My maternal Grandparents’ home in Colorado is this lumbering estate in my head, but I imagine that’s mostly because I haven’t been there since I was very young. When I think of it, I remember it being in the crook of a mountain, with woods all around where we used to hunt for toads and make videos of adventure stories with our cousins. There was a large wood porch around the second storey of the house, overlooking the woods and the mountains, from which I’d always get splinters. I remember Grandfather’s library, mostly histories and volumes on various wars, his German Shepherds (which responded to commands only in German), Grandmother’s Siamese cats (which responded to no commands whatsoever), the sink where we gutted and cleaned the fish we caught, and the music box. Mostly I remember the music box.

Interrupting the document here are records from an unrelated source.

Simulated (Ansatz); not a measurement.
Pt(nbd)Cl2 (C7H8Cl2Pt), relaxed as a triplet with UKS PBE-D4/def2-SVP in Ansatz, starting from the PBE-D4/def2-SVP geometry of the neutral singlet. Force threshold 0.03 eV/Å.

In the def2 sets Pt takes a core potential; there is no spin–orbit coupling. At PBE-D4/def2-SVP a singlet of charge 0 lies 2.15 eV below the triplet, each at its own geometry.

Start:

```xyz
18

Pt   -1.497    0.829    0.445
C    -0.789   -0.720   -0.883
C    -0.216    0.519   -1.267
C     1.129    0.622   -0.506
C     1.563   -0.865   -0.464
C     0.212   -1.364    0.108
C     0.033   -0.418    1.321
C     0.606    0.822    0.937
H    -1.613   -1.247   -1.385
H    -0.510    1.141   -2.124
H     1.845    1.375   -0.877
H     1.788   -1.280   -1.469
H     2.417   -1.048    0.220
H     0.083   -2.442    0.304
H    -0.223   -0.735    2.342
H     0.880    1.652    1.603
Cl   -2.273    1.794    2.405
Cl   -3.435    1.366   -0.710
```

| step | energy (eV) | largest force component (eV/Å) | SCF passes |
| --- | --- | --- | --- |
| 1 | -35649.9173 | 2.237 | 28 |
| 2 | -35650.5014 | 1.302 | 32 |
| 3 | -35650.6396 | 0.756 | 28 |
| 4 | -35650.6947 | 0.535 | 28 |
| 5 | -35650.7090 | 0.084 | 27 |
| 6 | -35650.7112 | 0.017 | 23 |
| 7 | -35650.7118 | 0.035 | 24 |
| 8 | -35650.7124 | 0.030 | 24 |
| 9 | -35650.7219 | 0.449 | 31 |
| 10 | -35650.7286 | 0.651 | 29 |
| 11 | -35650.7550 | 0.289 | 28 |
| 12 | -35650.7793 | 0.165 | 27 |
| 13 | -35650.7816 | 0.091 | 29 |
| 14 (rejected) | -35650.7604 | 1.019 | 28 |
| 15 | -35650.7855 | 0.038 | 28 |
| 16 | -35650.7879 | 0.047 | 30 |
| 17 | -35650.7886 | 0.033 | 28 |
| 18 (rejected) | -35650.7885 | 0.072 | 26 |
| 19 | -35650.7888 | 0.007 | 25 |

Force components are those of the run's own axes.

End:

It was on the ground floor, in a room I always thought of as the “ballroom,” although it wasn’t a ballroom and the only reason I thought of it that way was because of the music that the music box played. The music box is as tall as I was, or taller–a free-standing, larger piece of furniture that looks like an armoire or something, with a crank on the outside. Its body opens to dividing wooden slots in which are stored vinyl-record-sized metal disks with small rectangular holes in them. The top of the box opens like a record player’s top, and you lift a brass arm to set the disk into place, and then lower the arm and wind it up. I spent entire vacations, it felt like, examining the metal disks, picking out songs, winding up the device inside the box, and listening to music.
The songs were mostly popular songs from the late 19th/early 20th century, or classical works, but no matter which disks you played, all the music sounded like movements in one metallic symphony.
I thought of it this morning, because I am going here a week from today. I don’t know how much of the place I’ll get to see, but I hope to be able to explore the Music Room, with its various musical devices.